Maybe some time in the future you could tackle Markov Chains and how MCMC techniques work?
I couldn’t find an email for you so I thought the following would fit here, given that you started with pi. I don’t know if you’ve encountered the crank known as “Jain 108” but he’s proven that the accepted value of pi is wrong. The true value, which he calls “J pi” (for “Jain 108 pi”, get it?) is 3.144…. His stuff is all over and he wants you to buy one of his many books but I got the following at: http://www.jainmathemagics.com/product/137/default.asp?
Here’s the money quote:
” You’ve been spoonfed a lie for your whole life! The anointed Pi that you know (the Circle To Square relationship) is a deliberate disharmonic frequency. It does not equal 3.141592… Ask NASA, they use another value for pi! This erroneous pi value is merely an approximation for the limit or sum of millions and billions of triangular polygons (like narrow slices of a pizza) used to derive the circumference of the circle, fudging straight lines to achieve a smooth curve, using the Linear to comprehend or describe the Non-Linear Curve-Circumference. It does not reflect or account for the millions and billions of tiny or infinitesimal little Areas Under The Curve. The fundamental error is that our greatest mathematicians for thousands of years assumed, with brute force, that the more polygons we imposed the more magically that the Area Under The Curve would simply just disappear. Like der. An ancient and embarrassing intellectual faux pas.

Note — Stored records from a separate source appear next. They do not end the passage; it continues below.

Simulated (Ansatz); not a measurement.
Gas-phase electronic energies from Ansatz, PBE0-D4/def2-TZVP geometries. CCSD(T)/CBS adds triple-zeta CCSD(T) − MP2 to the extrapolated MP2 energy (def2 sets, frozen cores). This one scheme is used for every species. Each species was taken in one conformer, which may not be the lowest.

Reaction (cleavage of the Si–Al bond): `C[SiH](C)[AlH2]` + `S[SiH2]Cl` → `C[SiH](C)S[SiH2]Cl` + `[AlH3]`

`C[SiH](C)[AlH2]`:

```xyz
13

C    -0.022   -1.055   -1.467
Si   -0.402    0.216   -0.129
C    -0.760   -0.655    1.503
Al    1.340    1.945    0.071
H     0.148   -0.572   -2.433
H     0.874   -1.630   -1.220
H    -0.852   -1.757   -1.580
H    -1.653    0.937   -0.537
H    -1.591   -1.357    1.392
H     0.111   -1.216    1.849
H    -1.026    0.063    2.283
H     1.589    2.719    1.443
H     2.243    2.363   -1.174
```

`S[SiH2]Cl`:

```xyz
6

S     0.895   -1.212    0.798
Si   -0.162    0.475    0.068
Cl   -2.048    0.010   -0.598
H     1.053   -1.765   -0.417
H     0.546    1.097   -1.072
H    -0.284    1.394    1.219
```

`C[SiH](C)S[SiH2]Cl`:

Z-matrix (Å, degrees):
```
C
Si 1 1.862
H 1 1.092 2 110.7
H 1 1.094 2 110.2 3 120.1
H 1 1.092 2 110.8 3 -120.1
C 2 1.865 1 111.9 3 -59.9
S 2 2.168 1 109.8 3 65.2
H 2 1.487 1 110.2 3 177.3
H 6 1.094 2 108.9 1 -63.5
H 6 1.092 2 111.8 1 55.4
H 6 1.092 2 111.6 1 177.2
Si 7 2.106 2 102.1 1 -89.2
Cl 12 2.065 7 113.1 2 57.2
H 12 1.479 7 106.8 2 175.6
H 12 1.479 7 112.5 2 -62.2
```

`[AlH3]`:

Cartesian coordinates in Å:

• Fortunately, the True Value of Pi, known as JainPi = 3.144605511029693144… can be determined, by copying and comprehending the Phi-ratioed mathematics of flowers and crystals, the human canon and planetary distances from the sun: based on the Golden Root or Square Root of Phi (1.272… which is the height of the Cheop’s pyramid when its apothem or centre of base to edge length is 1 unit). JainPi = 4 / √ϕ (4 ÷ by the square root of Phi). It has algebraic golden roots derived from a 4th dimensional equation/polynomial (x4 + 16×2 – 256 = 0), contradicting all the books on its transcendentality.
• One purpose of this compendium is the promotion of International Conferences entitled: “IS PI A LIE?.” Its aim is to gather and harvest the greatest mathematical minds on the planet today, towards the Fibonaccization of East & West, to finally put an end to this ancient debate.
• Lots of interesting information on Traditional or Legacy Pi, has been included in this book and its sequel, volume 9, is specifically on Pi with some extra notes on JainPi.
• … it has been over a decade that Jain of Oz has speculated that Pi could be falsch and now with the release of his major work The Book of Phi, volume 8, confirming that it is indeed falsch, seasoned and once skeptical mathematicians are now reaching for their thesauri in search of superlatives that would do Jain 108 justice… openly and excitedly announcing without any doubt the correctness of JainPi… a phi-nomenon that takes us to the source of non-decaying spin of the electron and the physics of black holes… ”
My favorite part is ” once skeptical mathematicians are now reaching for their thesauri in search of superlatives that would do Jain 108 justice.” And NASA apparently uses J pi. What’s not to like about that?